Impact of specifying input types on function performance, when referencing arguments from Vector{Any}

I have a performance issue I’d like to solve. I need to reference some function arguments from a Vector{Any} array. Most of the time this is incurring an expensive allocation penalty. However, when I call an explicitly typed function, the allocation doesn’t happen, and the code runs much faster. I’ve written a MWE to demonstrate the issue. My problem is that unfortunately I cannot specify the input types to the degree required to save the allocation, so I’m wondering why it happens in some cases, and whether it can be avoided.

Here’s the MWE, and the output it produces:

using BenchmarkTools

struct TypeA{T<:Real}

struct TypeB{T<:Real}

function myfun1(a, b)
    return a.a * b.a + b.b

function myfun2(a::TypeA, b::TypeB)
    return a.a * b.a + b.b

function myfun3(a::TypeA{T}, b::TypeB{T}) where T <: Real
    return a.a * b.a + b.b

function myfun4(a::TypeA{Float64}, b::TypeB{Float64})
    return a.a * b.a + b.b

a = TypeA(1.)
b = TypeB(1.,2.)
v = [a, b]

@btime myfun1($a, $b)
@btime myfun1($v[1], $v[2])
@btime myfun2($v[1], $v[2])
@btime myfun3($v[1], $v[2])
@btime myfun4($v[1], $v[2])
# Added after post from mikmoore:
@btime myfun1($v[1]::TypeA, $v[2]::TypeB)
@btime myfun1($v[1]::TypeA{Float64}, $v[2]::TypeB{Float64})

julia> 2.125 ns (0 allocations: 0 bytes)
julia> 17.869 ns (1 allocation: 16 bytes)
julia> 19.079 ns (1 allocation: 16 bytes)
julia> 18.120 ns (1 allocation: 16 bytes)
julia> 3.333 ns (0 allocations: 0 bytes)
julia> 18.788 ns (1 allocation: 16 bytes)
julia> 2.416 ns (0 allocations: 0 bytes)

What’s also strange is that in my actual use case, parameterizing similar to myfun3 above is sufficient to avoid the allocations. Nevertheless, this is too constraining for my use case.

As long as you do this:

You’ll have problems:

Your best approach would be to make it a vector of a concrete type.

Unfortunately that’s not an option for me. What I don’t understand is if the allocation can be avoided in some circumstances, why can’t it be avoided in all of the ones I coded. After all, the code should be doing the same thing in all cases.

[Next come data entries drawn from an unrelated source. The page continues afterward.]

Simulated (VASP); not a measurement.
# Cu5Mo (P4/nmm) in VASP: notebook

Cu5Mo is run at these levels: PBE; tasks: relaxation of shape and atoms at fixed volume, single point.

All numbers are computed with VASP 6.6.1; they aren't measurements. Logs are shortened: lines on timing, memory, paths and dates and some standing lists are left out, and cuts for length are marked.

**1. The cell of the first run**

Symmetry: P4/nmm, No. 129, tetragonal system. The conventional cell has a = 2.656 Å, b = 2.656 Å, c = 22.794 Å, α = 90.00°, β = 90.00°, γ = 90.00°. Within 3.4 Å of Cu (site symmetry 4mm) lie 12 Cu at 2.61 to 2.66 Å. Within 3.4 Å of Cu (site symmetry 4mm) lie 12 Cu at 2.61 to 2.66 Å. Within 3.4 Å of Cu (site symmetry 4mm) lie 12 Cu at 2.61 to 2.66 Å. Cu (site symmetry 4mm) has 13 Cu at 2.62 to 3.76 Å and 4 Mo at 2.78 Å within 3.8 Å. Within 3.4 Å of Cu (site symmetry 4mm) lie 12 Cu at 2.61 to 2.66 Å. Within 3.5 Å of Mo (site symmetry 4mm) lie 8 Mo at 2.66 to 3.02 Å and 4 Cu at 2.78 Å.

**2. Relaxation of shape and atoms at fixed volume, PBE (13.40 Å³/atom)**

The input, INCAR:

Note also that the arguments made in the post you link to do not apply to my use case. I do not care about the performance of constructing or manipulating the vector. I only care about the performance of a function that uses some of the entries. We know, from the last case in my MWE, that the lookup time of those entries is not a problem. The problem is the allocation. And we also know that it’s possible for the compiler to avoid this allocation.

I’m also curious and watching here to understand why myfun4 shows better performance. But you’ll still pay the price for unwrapping the abstract type somewhere.

I didn’t know that Julia was smart enough to make myfun4 use static dispatch with uncertain inputs!

I’m fairly confident that the reason myfun4 works well here is that Julia knows that the inputs are either those precise concrete types or that it can throw an error. For all the others, there are an infinite number of possible input types and so dynamic dispatch is required.

I’m not sure this will work in your actual use case, but concrete Union-typed arrays perform very well using union splitting (automatic if-else logic over a limited number of known types). In this example you could construct this using v = Union{typeof(a),typeof(b)}[a, b] and should see most of the performance recovered. A tuple can be an inhomogeneous container and could also work here v = (a, b), but again may not work in your real application.

1 Like

Your answer seems to imply that dynamic dispatch implies allocation (at least in this case). Is that true? I don’t understand the reason for this. Can you share any references?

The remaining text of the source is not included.